A marked feature in a police constable - I might call it a useful defect

is his lack of imagination. The absence of this quality tends to keep down exaggeration, and has a particular value in the witness box. Truth cannot be expressed too simply. It is dangerous to attempt to embellish it. More than once I have known a prisoner to be "run in" who on his way to the station has anxiously inquired the name of the Magistrate before whom he will appear on the morrow, and then on being informed he will express his satisfaction or his contempt for "Old Plowden," with a free indulgence in the vernacular. The constable will repeat it all in the witness box with an absolutely unmoved countenance, without the trace of a smile or the exhibition of the slightest feeling. It is his duty to report faithfully what a prisoner may say. This is all that is present to his mind - his duty. What the prisoner may have said from any other point of view, or how he may have said it, concerns him not at all, and has no effect whatever on his imagination.
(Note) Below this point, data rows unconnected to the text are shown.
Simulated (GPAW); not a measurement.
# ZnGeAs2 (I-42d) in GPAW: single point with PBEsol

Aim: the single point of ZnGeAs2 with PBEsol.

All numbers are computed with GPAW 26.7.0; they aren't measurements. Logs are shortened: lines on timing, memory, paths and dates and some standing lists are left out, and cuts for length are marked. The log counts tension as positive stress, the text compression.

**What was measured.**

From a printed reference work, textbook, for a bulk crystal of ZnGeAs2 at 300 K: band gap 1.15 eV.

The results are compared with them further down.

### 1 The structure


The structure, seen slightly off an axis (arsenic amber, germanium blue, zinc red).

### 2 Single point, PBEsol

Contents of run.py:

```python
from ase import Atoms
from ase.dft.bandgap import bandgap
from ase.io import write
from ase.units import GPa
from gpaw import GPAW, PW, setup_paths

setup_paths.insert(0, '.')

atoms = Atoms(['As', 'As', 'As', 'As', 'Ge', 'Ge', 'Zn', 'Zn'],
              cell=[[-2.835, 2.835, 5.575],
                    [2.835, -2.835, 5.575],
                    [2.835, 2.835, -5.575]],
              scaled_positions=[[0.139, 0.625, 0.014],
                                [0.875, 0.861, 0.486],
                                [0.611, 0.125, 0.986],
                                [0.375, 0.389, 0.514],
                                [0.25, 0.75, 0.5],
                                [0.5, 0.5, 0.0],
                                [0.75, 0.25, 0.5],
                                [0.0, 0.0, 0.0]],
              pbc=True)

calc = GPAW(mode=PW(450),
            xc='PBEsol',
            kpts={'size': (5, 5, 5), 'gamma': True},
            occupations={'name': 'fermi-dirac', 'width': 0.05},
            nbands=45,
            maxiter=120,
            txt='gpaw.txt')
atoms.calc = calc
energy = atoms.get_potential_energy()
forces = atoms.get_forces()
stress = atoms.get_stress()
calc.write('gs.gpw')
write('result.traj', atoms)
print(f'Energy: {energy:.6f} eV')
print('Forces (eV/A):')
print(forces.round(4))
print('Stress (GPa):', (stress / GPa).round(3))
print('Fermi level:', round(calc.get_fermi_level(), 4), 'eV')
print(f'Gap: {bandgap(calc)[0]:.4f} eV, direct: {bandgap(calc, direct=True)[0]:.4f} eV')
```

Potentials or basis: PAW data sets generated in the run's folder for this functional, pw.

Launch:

It follows that as a rule police constables make very reliable witnesses. Their memory, too, is generally excellent, and it is very seldom they give any sign of undue feeling or prejudice. I feel under endless obligations to them not only for their assistance as truthful and intelligent witnesses, but generally for their never failing courtesy and the alacrity which they bring to the discharge of any duty that may be required of them.

SUBTITLE G: EXPERIENCE

220. JOSIAH ROYCE. Outlines of Psychology. (1903. p. 221.) We have only to consider the origin of our perceptions in order to become convinced that what at present our sense organs show us with regard to the object, not only constitutes but a small portion of what we know or may know about the object, but also has acquired its whole present meaning for us through processes that, in the past, have been as complex as those of the grasping child, or perhaps much more complex than his have yet become. Our present conscious perception of any object which impresses our sense organs is a sort of brief abstract and epitome of our previous experience in connection with such objects. . . . The total result of all such experiences is epitomized in the present instantaneous perception of this object. . . . What we mean by the perception of an object is a cerebral process involving features of the foregoing kinds. The substance of the matter is that the present sense disturbance is at once associated with a consciousness due to already established motor habits, which have been trained in the presence of objects similar to the one now present. These habits may be of the most various kinds, and the consciousness excited by the object may have the most various relations to the habits themselves. They were slowly acquired, by means of acts that took a considerable time, and that were associated with the varied and complex consciousness. The perception is relatively instantaneous. It is a case of simultaneous association. The practical application of all this is obvious. If you are to train the powers of perception, you must train the conduct of the person who is to learn how to perceive. Nobody sees more than his activities have prepared him to see in the world. We can observe nothing to which we have not already

learned to respond. The training of perception is as much a practical training as is the learning of a trade. And it is this principle upon which the value of all arts, such as those of drawing, of experimenting, and of workmanship, depends, in so far as such arts are used, as in all modern training is constantly done for the sake of developing the power to perceive. It is because he has played music that the musician so well perceives music. It is because of his habits of workmanship that the skilled artisan or engineer can so well observe the things connected with his trade. It is because they do not know what to do that the untrained travelers in a foreign land often see so little, and find what they had hoped to be a wealth of new experience a dreary and profitless series of perplexities.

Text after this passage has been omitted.